Python Clustering 'purity' metric

Asked 2/12, 2015 at 16:14 Answered 12/7, 2019 at 19:31

I'm using a Gaussian Mixture Model (GMM) from sklearn.mixture to perform clustering of my data set.

I could use the function score() to compute the log probability under the model.

However, I am looking for a metric called 'purity' which is defined in this article.

How can I implement it in Python? My current implementation looks like this:

from sklearn.mixture import GMM

# X is a 1000 x 2 array (1000 samples of 2 coordinates).
# It is actually a 2 dimensional PCA projection of data
# extracted from the MNIST dataset, but this random array
# is equivalent as far as the code is concerned.
X = np.random.rand(1000, 2)

clusterer = GMM(3, 'diag')
clusterer.fit(X)
cluster_labels = clusterer.predict(X)

# Now I can count the labels for each cluster..
count0 = list(cluster_labels).count(0)
count1 = list(cluster_labels).count(1)
count2 = list(cluster_labels).count(2)

But I can not loop through each cluster in order to compute the confusion matrix (according this question)

Bortman answered 2/12, 2015 at 16:14 Comment(6)

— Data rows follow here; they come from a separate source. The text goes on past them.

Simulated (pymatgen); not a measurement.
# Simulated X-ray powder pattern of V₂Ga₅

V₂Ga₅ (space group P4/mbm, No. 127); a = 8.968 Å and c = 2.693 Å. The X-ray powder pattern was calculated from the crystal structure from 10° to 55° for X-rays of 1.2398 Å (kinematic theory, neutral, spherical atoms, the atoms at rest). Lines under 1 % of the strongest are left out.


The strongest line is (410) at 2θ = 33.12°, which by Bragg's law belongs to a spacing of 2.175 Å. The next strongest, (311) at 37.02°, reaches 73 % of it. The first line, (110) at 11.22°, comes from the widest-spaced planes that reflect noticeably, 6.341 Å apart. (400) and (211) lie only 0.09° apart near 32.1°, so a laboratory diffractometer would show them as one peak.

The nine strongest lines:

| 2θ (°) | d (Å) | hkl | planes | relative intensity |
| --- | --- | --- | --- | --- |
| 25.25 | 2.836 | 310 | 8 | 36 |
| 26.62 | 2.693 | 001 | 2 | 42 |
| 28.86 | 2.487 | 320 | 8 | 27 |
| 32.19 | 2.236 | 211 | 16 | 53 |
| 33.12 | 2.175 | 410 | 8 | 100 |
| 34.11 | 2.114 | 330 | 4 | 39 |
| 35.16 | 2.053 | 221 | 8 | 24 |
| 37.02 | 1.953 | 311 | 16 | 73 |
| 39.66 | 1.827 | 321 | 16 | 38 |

That paper is pretty opaque. This answer on crossvalidated simplifies the procedure a bit. – Kisangani 2/12, 2015 at 16:23

Please post the code you have so far, and tell us about the data structures involved. – Kisangani 2/12, 2015 at 16:29

At the moment, my code is: from sklearn.mixture import GMM clusterer = GMM(5, 'diag') clusterer.fit(X) cluster_labels = clusterer.predict(X) I see that in order to compute the purity I need the confusion matrix. Now, my problem is that I can't loop through each cluster and count how many objects were classified as each class – Bortman 2/12, 2015 at 16:41

Alright. And what is X? Is it a numpy array? If so, what are its dimensions and what data does it contain? (Notice how I edited that code into the body of your question. Please do that from now on when you have something additional to share) :) – Kisangani 2/12, 2015 at 18:16

Yes, it's a NumPy array (1000L, 2L). Data are extracted from MNIST dataset (200 examples for 5 classes) and I read them as a float type. Then, I computed the PCA in order to reduce the dimensionality and now my task is to cluster X using GMM varying the number of clusters and to compute purity for every choice of number of clusters. – Bortman 2/12, 2015 at 19:25

You say "my problem is that I can't loop through each cluster and count...", but it's difficult to help with just that information. Please show us the problematic code and describe the problem by editing it into your question. – Kisangani 2/12, 2015 at 22:4

David's answer works but here is another way to do it.

import numpy as np
from sklearn import metrics

def purity_score(y_true, y_pred):
    # compute contingency matrix (also called confusion matrix)
    contingency_matrix = metrics.cluster.contingency_matrix(y_true, y_pred)
    # return purity
    return np.sum(np.amax(contingency_matrix, axis=0)) / np.sum(contingency_matrix)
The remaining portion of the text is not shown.